Wednesday, March 23, 2011

Faith and Respect are funny things...mix accordingly

Faith in itself can be a troubling issue, at times we hand it out where it is not deserved, at time we never receive it when it is only rightly deserved. However it isn't always a terrible thing, it can work in great harmony forming some of the best relationships, friendships, or even partnerships period in life... However this is a blog regarding chaos and craziness so of course we will not be discussing an example of that harmonious balance. Respect works much in the same way, handed out to the undeserving and neglected of those who are very worthy of it. What happens when you mix these traits with emotions can be basis for a solid time tested bond, or a recipe for disaster! Again the blog is not titled "Fun, Happy, Harmonious Times in the Life of Yours Truly" so let us take a look at that sarcastic filled recipe for disaster shall we!?

I am by no means naive, however sometimes I feel that I am too giving with my emotions and trusts, sadly not a cycle I can break. I bring new meaning to the term "turn the other cheek" and even when I have run out of cheeks, I find myself still holding on to things I have put faith and respect in. Giving myself in ways that others may not feel is even close to necessary, even borderline absurd.  I do it in all aspects of life, job relationships, friendships, and it has most definitely been a downfall in ALL of my relationships. I like to think of myself as slightly selfless (excuse me if I sound mildly conceited right now, but I have a point just stay with me) However don't have the full definition down because to be selfless means you give without expecting in return or having any feelings pretty much. I can most definitely give without expecting per say, the same thing in return, yet I can not kick those egotistical selfish desires for some type of recognition. In after thought maybe I am not as selfless as I like to think, maybe the word for it is overly generous. LOL. I will reschedule my day to fit in the need of someone close, I will give you my last dollar if you need it, there are many extremes that I will go to to make those I keep close feel loved, or to make sure they never go without, even if it brings me struggles, or some type of inner turmoil. That said I feel I am only fairly deserved a thank you, or a form of recognition or gratitude of some sort, apparently I am wrong in this thought; at least my past dealings have shown me so.

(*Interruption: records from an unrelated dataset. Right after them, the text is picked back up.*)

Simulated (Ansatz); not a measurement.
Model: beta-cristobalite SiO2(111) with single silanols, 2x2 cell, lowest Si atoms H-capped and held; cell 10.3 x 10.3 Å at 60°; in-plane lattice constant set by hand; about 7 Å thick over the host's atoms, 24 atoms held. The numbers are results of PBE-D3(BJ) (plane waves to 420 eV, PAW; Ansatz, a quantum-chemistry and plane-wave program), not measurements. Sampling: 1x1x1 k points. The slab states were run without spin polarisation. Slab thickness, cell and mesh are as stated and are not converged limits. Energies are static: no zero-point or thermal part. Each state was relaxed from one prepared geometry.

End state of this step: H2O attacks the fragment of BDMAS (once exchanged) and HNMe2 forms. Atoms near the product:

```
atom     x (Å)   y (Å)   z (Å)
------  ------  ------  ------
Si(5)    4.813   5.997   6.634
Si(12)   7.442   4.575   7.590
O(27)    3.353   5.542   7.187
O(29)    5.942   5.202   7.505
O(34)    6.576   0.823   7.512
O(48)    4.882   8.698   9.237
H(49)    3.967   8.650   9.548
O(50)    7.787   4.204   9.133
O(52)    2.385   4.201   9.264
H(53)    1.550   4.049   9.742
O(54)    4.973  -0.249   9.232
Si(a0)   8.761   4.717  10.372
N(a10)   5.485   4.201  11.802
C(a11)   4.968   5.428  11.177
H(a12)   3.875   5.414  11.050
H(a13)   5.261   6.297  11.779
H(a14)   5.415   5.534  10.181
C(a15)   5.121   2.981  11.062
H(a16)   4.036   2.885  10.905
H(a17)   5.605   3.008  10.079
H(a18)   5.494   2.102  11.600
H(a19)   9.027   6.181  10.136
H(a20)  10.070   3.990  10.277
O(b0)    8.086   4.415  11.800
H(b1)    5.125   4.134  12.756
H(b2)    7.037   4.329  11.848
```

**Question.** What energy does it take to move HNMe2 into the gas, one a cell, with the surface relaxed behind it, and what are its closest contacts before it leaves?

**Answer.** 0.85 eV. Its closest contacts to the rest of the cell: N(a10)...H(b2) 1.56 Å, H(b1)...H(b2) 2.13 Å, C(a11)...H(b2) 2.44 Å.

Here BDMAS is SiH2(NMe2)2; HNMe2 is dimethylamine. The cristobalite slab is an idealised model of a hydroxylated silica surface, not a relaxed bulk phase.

I have formed many long lasting close knit tight bonds with many different types of people there has to be some reason for that; I'd like to think that it is because I am a likable caring person. I have been guilty of giving faith and respect to those who have never taken the time out of their day to show me that gratitude or recognition that I feel I am so justly owed, however I never cease to be there or care for those people. I feel that lots of times that comes back to bite me in my own emotional ass. But that bite never seems to sting as much as it does when you watch these same people shout the praises, of those doing next to nothing for them, from the roof tops! GRRRRRRR!!! So quick to jump on the "New faith bandwagon" hold on to every word of such new introduction of some unbacked hope being offered, that  they forget about those who have been there like concrete and more giving than then the RedCross! WTF!!! Then you over time watch "New faith's" word fall through, again and again, but yet "new faith" is some how getting all the respect and faith that you have more than time testedly deserve??? Curious situation this is, because some how when this new movement falls through or passes you are still leaning on the same concrete you metaphorical spit on by never acknowledging!!! So I sit back and fight the sensations of being straight jacket, screaming profanities, while being sedated in a psych ward, and some how find the strength to continue to be that rock for you..... all because I care....so does it come to a point where you have to separate your emotions and be realistic or do you continue to do onto others as you would love to have done on to you? It's really a moral crossroads for me and I am not sure if I will ever have the correct answer, all I know is that those sensations of straight jackets, some days feel more like premonitions of my immediate, near future!